Streaming your TV and video entertainment allows you to watch what you want when you want it, as long as what you want to watch is contained within the catalog of content the subscription service you pay for offers.
But what if it doesn’t? What if the content you want to watch is live television, such as today’s local news, weather or live sports? For that, you need a TV antenna.
Whereas in the past, you needed a cable box to pick up local television and live TV, in the age of cord-cutting and streaming apps, you can watch the same local content without a cable box by using a digital HDTV antenna such as a Mohu TV antenna.
This enables you to stop paying for hundreds of channels you never watch. Instead, switch to streaming only what interests you, including live and local TV, by combining your favorite streaming apps including Fubo TV, with a digital Mohu TV antenna. Best of all, you even get the benefit of unlimited digital DVR to use with your OTA antenna just like you do with your streaming app.
What is the Mohu TV Antenna?
The Mohu TV Antenna is a digital HDTV antenna, otherwise known as an OTA, or over-the-air, antenna.
What Can You Watch With the Mohu TV Antenna?
- Major national networks – Like NBC, CBS, ABC, FOX, PBS, the CW and More!
- Local news and weather
- Live sports – Including the Olympics, World Cup, NBA Finals and Super Bowl
- Children’s shows
- Popular sitcoms
How is the Broadcast Quality With the Mohu TV Antenna?
A digital TV antenna gives you the best high-definition picture quality available, static-free, with HD sub-channels and digital resilience.

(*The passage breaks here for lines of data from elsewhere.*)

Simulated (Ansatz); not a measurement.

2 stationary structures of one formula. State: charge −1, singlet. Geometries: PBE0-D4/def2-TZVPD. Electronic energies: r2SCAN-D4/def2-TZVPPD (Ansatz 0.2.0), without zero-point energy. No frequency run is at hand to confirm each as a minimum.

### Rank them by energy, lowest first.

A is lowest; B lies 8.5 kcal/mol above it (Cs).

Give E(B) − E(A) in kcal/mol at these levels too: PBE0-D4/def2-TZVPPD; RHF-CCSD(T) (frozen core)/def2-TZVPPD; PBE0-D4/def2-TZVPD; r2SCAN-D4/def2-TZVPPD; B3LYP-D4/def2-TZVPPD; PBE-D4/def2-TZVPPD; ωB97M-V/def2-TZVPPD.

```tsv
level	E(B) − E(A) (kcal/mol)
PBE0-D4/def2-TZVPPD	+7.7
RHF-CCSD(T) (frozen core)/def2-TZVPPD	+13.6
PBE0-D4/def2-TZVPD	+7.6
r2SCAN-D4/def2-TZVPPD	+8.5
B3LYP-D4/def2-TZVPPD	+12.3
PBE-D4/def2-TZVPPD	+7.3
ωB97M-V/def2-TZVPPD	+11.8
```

How Much Does it Cost to Watch Live TV With a Mohu TV Antenna
Unlike with a streaming app, which costs you a recurring fee to keep your service active, with a digital antenna, you pay once for the antenna. After that, all the live TV you want to watch is free forever.
How to Install a Mohu Indoor TV Antenna
You can install a Mohu indoor antenna to any TV lickety-split. To install it into a monitor or home theater TV with no tuner built in could be a bit more difficult, if in cases not at all possible. But if the unit is identified as a television, it will have a coaxial access point into which you can screw an antenna to attach it.
Troubleshooting Signal Issues
If no channels, not enough channels, or not the channels you want are showing from your scan, you may have to move your antenna and scan again. It may take several rescans, moving the antenna again between each scan, until you find the perfect position for the channels and reception you want.
If you’re still having trouble picking up signals, or the signals you want, there are digital antenna amplifiers and even digital antennas with integrated amplifiers built in that, just as they sound, amplify the signal they receive. This conceivably allows you to receive more signals and view the signals you do receive more clearly.